2023 AMC 10A Problems/Problem 17

Problem

Let $ABCD$ be a rectangle with $AB = 30$ and $BC = 28$ . Point $P$ and $Q$ lie on $\overline{BC}$ and $\overline{CD}$ respectively so that all sides of $\triangle{ABP}, \triangle{PCQ},$ and $\triangle{QDA}$ have integer lengths. What is the perimeter of $\triangle{APQ}$ ?

$\textbf{(A) } 84 \qquad \textbf{(B) } 86 \qquad \textbf{(C) } 88 \qquad \textbf{(D) } 90 \qquad \textbf{(E) } 92$

Video Solution

https://www.youtube.com/watch?v=RiUlGz-p-LU&t=71s

Solution 1

$[asy] /* ~ItsMeNoobieboy */ size(200); pair A, B, C, D, P, Q; A = (0,28/30); B = (1,28/30); C = (1,0); D = (0,0); P = (1,12/30); Q = (21/30,0); draw(A--B--C--D--cycle); draw(A--P--Q--cycle); dot("$A$",A,NW,linewidth(4)); dot("$B$",B,NE,linewidth(4)); dot("$C$",C,SE,linewidth(4)); dot("$D$",D,SW,linewidth(4)); dot("$P$",P,E,linewidth(4)); dot("$Q$",Q,S,linewidth(4)); label("$30$",midpoint(A--B),N); label("$16$",midpoint(B--P),E); label("$34$",midpoint(A--P),NE, red); label("$28$",midpoint(A--D),W); label("$21$",midpoint(D--Q),S); label("$35$",midpoint(A--Q),SW, red); label("$9$",midpoint(Q--C),S); label("$12$",midpoint(C--P),E); label("$15$",midpoint(Q--P),SE, red); [/asy]$

We know that all side lengths are integers, so we can test Pythagorean triples for all triangles.

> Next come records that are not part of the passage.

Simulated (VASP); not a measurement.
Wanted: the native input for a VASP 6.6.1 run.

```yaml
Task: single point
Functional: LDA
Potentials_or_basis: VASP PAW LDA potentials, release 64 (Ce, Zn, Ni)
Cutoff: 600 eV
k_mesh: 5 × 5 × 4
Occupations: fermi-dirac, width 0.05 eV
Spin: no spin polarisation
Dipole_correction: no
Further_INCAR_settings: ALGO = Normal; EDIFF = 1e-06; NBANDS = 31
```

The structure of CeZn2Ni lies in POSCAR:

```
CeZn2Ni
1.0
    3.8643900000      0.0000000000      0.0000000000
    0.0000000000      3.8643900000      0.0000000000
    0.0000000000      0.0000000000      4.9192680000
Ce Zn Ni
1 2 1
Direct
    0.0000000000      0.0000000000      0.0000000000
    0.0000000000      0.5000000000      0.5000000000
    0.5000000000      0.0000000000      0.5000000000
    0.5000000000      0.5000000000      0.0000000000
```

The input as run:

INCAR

First, we focus on $\triangle{ABP}$ . The length of $AB$ is $30$ , and the possible (small enough) Pythagorean triples $\triangle{ABP}$ can be are $(3, 4, 5), (5, 12, 13), (8, 15, 17),$ where the length of the longer leg is a factor of $30$ . Testing these, we get that only $(8, 15, 17)$ is a valid solution. Thus, we know that $BP = 16$ and $AP = 34$ .

Next, we move on to $\triangle{QDA}$ . The length of $AD$ is $28$ , and the small enough triples are $(3, 4, 5)$ and $(7, 24, 25)$ . Testing again, we get that $(3, 4, 5)$ is our triple. We get the value of $DQ = 21$ , and $AQ = 35$ .

We know that $CQ = CD - DQ$ which is $9$ , and $CP = BC - BP$ which is $12$ . $\triangle{CPQ}$ is therefore a right triangle with side length ratios ${3, 4, 5}$ , and the hypotenuse is equal to $15$ . $\triangle{APQ}$ has side lengths $34, 35,$ and $15,$ so the perimeter is equal to $34 + 35 + 15 = \boxed{\textbf{(A) } 84}.$

~Gabe Horn ~ItsMeNoobieboy ~oinava

Solution 2

Let $BP=y$ and $AP=z$ . We get $30^{2}+y^{2}=z^{2}$ . Subtracting $y^{2}$ on both sides, we get $30^{2}=z^{2}-y^{2}$ . Factoring, we get $30^{2}=(z-y)(z+y)$ . Since $y$ and $z$ are integers, both $z-y$ and $z+y$ have to be even or both have to be odd. We also have $y<31$ . We can pretty easily see now that $z-y=18$ and $z+y=50$ . Thus, $y=16$ and $z=34$ . We now get $CP=12$ . We do the same trick again. Let $DQ=a$ and $AQ=b$ . Thus, $28^{2}=(b+a)(b-a)$ . We can get $b+a=56$ and $b-a=14$ . Thus, $b=35$ and $a=21$ . We get $CQ=9$ and by the Pythagorean Theorem, we have $PQ=15$ . We get $AP+PQ+AQ=34+15+35=84$ . Our answer is $\boxed{\textbf{(A) } 84}.$

If you want to see a video solution on this solution, look at Video Solution 1.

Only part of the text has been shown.